The hangover theory (what Krugman calls the Austrian Business Cycle Theory) is perversely seductive—not because it offers an easy way out, but because it doesn’t. It turns the wiggles on our charts into a morality play, a tale of hubris and downfall. And it offers adherents the special pleasure of dispensing painful advice with a clear conscience, secure in the belief that they are not heartless but merely practicing tough love. Powerful as these seductions may be, they must be resisted—for the hangover theory is disastrously wrongheaded. Recessions are not necessary consequences of booms. They can and should be fought, not with austerity but with liberality—with policies that encourage people to spend more, not less.

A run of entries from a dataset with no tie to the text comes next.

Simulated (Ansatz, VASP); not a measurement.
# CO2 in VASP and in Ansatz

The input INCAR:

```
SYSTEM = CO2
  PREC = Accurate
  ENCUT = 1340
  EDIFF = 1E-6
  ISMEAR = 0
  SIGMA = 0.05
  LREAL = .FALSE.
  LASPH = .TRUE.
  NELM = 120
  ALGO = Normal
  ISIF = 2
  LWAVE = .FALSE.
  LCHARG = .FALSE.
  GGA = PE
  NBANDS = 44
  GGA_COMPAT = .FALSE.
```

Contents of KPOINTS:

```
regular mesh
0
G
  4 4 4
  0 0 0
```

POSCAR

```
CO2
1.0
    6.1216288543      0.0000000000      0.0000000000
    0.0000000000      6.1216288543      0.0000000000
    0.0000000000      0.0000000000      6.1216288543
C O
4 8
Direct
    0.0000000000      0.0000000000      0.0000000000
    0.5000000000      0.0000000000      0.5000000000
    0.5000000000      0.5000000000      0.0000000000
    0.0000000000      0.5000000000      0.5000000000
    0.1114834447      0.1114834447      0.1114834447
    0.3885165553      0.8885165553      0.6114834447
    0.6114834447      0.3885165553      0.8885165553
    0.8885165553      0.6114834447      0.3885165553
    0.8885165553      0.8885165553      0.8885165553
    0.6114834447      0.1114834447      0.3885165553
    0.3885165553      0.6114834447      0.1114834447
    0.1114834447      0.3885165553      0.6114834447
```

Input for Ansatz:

Krugman wrote this more than twenty years ago but has not changed his views since then. Not surprisingly, he reduces accounts of mal-investment—in fact, he doesn’t even use that term, wrongly calling it “overinvestment” instead—to mere moral tut-tuts which actually are dangerous because Austrians, in Krugman’s view, malevolently urge people to stop spending at a time when increased spending is needed most. In short, booms are good, always good. Booms bring prosperity, and anything that discourages prosperity is bad, end of argument.

This analysis misjudges both booms and busts, which the current political and academic climate tends to reward rather than punish. (Robert Murphy goes into detail about Krugman’s errors in this article, one well worth reading.) If Krugman believes booms are good and should be maintained perpetually, then it is reasonable to believe that anything less that outright condemnation of a bust borders on being immoral. When that viewpoint is combined with Krugman’s increasing left-wing radicalism, it is not hard to understand his unrelenting hostility to Austrians and their viewpoints. When he first criticized the Austrian business cycle theory in 1998, his take was that Austrians were wrong, dismissively so, but he stopped there. Today, he wants readers to believe that Austrians are Evil People who want others to live in poverty and starve to death. We no longer are dealing with intellectual disagreements but rather a titanic battle between the Forces of Good and Evil and Krugman is on the side of Good. One cannot argue with anyone defending free markets and market prices because, in his words, “the mendacity is the message.”

Krugman’s radicalism notwithstanding, we still must deal with his argument that economic booms not only are desirable but that they can be sustained indefinitely with no resulting damage to the economy. This is not to say that a sustained boom contains no fluctuations; even Krugman admits that, but he also believes that government simply can make adjustments on the fly to even the rough places, something that requires the election of like-minded progressives that believe government can work near economic miracles.

Why, then, do Austrians hold that booms cannot be sustained? First, and most important, Austrians point out that the conditions that create the boom are not benign. Booms occur when monetary authorities (i.e., Federal Reserve System or some other national central bank) hold interest rates below market levels by expanding the supply of money for the purpose of expanding borrowing for business expansion. This increases the demand for capital goods (and factors of production associated with their creation) and puts new money into the hands of employees in those associated industries. The employees spend the money on consumer goods, creating new demand for those products.